My theological journey has been largely influenced by an ambivalent relationship I have with the theology of Karl Barth. Karl Barth’s famous and decisive “Nein!” to Emil Brunner simultaneously expressed something important and yet, at the same time, said something false.1 On the one hand, any responsible theologian would recognize that identifying God and His purposes with the creation risks falling into idolatry. Beyond this, the amounts of historical evils that have been perpetuated by a sense of a natural order of things that Christians have fallen into, including notably the German Holocaust, behooves us to be, at the minimum, incredibly frightened by natural theology. At the same time, despite protests and attempts to suggest that Romans 1.20 doesn’t mean what it seems to mean prima facie (or, ala Douglas Campbell, suggest it isn’t reflective of Paul’s own thinking), any highly warranted reading of that passage and the rest of the Scriptures, such as Psalms 19, would recognize that nature is a critical component of the understanding God.

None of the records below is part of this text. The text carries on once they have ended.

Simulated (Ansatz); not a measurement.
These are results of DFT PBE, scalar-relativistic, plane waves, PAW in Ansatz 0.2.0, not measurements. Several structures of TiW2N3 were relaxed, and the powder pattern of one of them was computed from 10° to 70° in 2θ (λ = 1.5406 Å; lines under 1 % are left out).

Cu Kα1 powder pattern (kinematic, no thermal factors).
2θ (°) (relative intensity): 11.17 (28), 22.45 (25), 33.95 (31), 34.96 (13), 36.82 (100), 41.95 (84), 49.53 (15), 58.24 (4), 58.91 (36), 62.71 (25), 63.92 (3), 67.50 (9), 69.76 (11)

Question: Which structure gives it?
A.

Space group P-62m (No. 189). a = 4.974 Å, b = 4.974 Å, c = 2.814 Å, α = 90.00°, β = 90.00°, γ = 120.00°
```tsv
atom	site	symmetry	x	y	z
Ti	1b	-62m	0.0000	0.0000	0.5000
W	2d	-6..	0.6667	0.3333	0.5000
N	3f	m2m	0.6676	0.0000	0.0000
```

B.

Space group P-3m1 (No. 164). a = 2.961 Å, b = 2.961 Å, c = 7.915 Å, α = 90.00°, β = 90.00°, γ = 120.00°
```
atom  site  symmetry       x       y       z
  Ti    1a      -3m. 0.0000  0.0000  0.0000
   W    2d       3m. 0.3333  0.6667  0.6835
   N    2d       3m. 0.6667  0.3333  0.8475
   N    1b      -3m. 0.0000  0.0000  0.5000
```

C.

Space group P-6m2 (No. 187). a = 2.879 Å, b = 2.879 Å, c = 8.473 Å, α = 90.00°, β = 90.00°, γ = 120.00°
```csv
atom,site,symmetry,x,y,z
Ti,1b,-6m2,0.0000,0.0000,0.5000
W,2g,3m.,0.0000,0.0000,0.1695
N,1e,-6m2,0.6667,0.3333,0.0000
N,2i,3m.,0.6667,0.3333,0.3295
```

To that end, perhaps the problem with natural theology is not the problem of nature, but rather the problem of theology. The act of doing theology makes an implicitly bold claim: that the mind comprehends God’s nature and purposes in such a way that a person who possesses such understanding can reliably communicate this knowledge to other persons. We have been accustomed as Christians to think we can possess such theological knowledge in virtue of the Bible being the embodiment of theological knowledge about God, Paul’s words in Romans 2.20 to the hypothetical Jewish sage who think they possess in the Torah as an embodiment of knowledge and truth should give great caution and concern about seeing the Bible as an embodiment of theological knowledge. Ultimately, God’s Word and instruction is about giving us light for the path we should follow in our life, not so much about light to the inner recessing of our minds (Psa. 119). Nevertheless, certainly, we can suggest that knowledge about God and His veiled purposes is transmitted not by the words of Scriptures, but through the Scriptures in the formation of the heart so that the person is prepared to receive God’s Wisdom. Through the work of the Triune God in our life, we can hope to arrive at such wisdom.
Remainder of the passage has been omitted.